The desperation of legislators to extend their careers reached new extremes with the recent introduction, and immediate revision, of an initiative to loosen term limits. The circus surrounding this initiative makes clear that the majority of legislators put their own personal careers before the needs of California.

The conventional wisdom is that the governor and Legislature are working on a combination of redistricting reform and term-limits extensions. Why are redistricting reforms so openly linked to term-limits extensions? Because the incumbents refuse to vote for a vital measure–redistricting reform–unless they get career-extending term-limits changes. The two are not naturally related.

In fact, short term limits aid increases in competitiveness and diversity that result from fair redistricting. Yet virtually every article mentions the two proposals together, because the Legislature is holding redistricting reform hostage to term-limit changes.

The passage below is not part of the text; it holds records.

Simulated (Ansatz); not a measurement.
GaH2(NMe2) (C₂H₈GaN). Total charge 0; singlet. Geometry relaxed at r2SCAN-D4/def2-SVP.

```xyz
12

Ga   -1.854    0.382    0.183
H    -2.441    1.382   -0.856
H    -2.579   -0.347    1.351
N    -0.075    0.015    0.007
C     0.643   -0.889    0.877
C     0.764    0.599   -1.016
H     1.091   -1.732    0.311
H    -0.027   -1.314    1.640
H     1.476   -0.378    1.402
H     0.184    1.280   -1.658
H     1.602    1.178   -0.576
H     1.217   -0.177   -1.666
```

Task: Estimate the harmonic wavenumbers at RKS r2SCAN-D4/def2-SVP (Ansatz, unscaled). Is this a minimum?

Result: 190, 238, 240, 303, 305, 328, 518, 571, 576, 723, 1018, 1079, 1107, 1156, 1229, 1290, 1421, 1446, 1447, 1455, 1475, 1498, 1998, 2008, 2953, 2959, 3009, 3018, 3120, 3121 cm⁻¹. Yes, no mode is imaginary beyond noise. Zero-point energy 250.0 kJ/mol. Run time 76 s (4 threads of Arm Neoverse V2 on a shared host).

After reading poll after poll showing overwhelming public support for California’s current term limits, legislators faced what should be an obvious choice. They should honestly make their case to the voters that term limits should be extended or abolished. Unfortunately, and predictably, California’s Legislature instead chose the path of deceit and trickery. Does anyone still wonder why Californians continue to hold the Legislature in such low regard?

California currently limits legislators to no more than six years of service in the Assembly and eight in the Senate. The proposed initiative extends current legislators’ terms in office to a maximum of 18 years, but legislators pitch the proposal as “shortening terms to 12 years.” The claimed 12-year limit is waived, of course, if it would impact any current legislator’s time in their current office. Any doubt regarding the dominance of legislators’ self-interest was eliminated when the initiative quickly was rewritten with the sole purpose of remove lingering doubts about state Senator Don Perata’s ability to serve a full 16 years in the Legislature.

The “12-year limit” deceit is only the first trick up the legislators’ sleeve. The second hides the proposal’s benefits to lobbyists. For years Sacramento insiders and their academic allies have claimed that term limits benefit special-interest groups. Such claims rely on the lack of long-term memory among California voters, hoping that voters will forget that special interests have dominated Sacramento long before term limits kicked in just 11 years ago. The reality is that lobbyists gradually cultivate enough influence with each legislator to guarantee a vote for their interests. Term limits upset this mutually beneficial arrangement by rotating in fresh legislators every six years in the Assembly and eight years in the Senate.

Note, that no state legislator has been indicted for fraud since term limits took effect. Five legislators–a bipartisan coalition of three Democrats and two Republicans–were convicted of taking bribes, extortion and/or influence-peddling shortly before term limits finally cut short the cozy relations between legislators and lobbyists.

The benefits to special interests are highlighted by the support for the term-limits extension coming from two of the largest special interests in Sacramento: the California Teachers Association and the California Chamber of Commerce. Neither would back an initiative that limits its own power and influence. Each stands to benefit from long-term relationships with legislators who serve anywhere up to 18 years in office. They also will benefit from the reduced need to fund candidates in competitive open-seat primary elections every six to eight years, as under this extension incumbents can coast to re-election for over a decade.

The ultimate reality is that California’s term limits work. Term limits removed the self-proclaimed “Ayatollah of the Assembly” from office and ensured that no single individual ever accumulated such power again. Term limits increase accountability, requiring every incumbent to go before the voters in an open-seat election at least every eight years. Term limits, together with the fair redistricting plan of the 1990s, led to unprecedented increases in the number of women and Latinos elected to the California Legislature from both parties. Some of these gains have been lost to the 2001 incumbent-protection gerrymander; but good policy would be to restore fair redistricting, not to give up on term limits, too.

The duplicitous efforts of incumbents to extend their careers behind a smoke screen of false claims and misleading advertisements will fail. The voters are not as dumb as some legislators and their campaign consultants seem to believe. Redistricting reform is needed and legislators should pass it on its own. If legislators start acting in the interests of the people instead of the special interests, their approval ratings could rise and perhaps then voters might decide to extend term limits, without the need to fool them into doing so.

Pete Schabarum and Lew Uhler were co-authors of Proposition 140 and co-chairmen of the Yes on 140 campaign.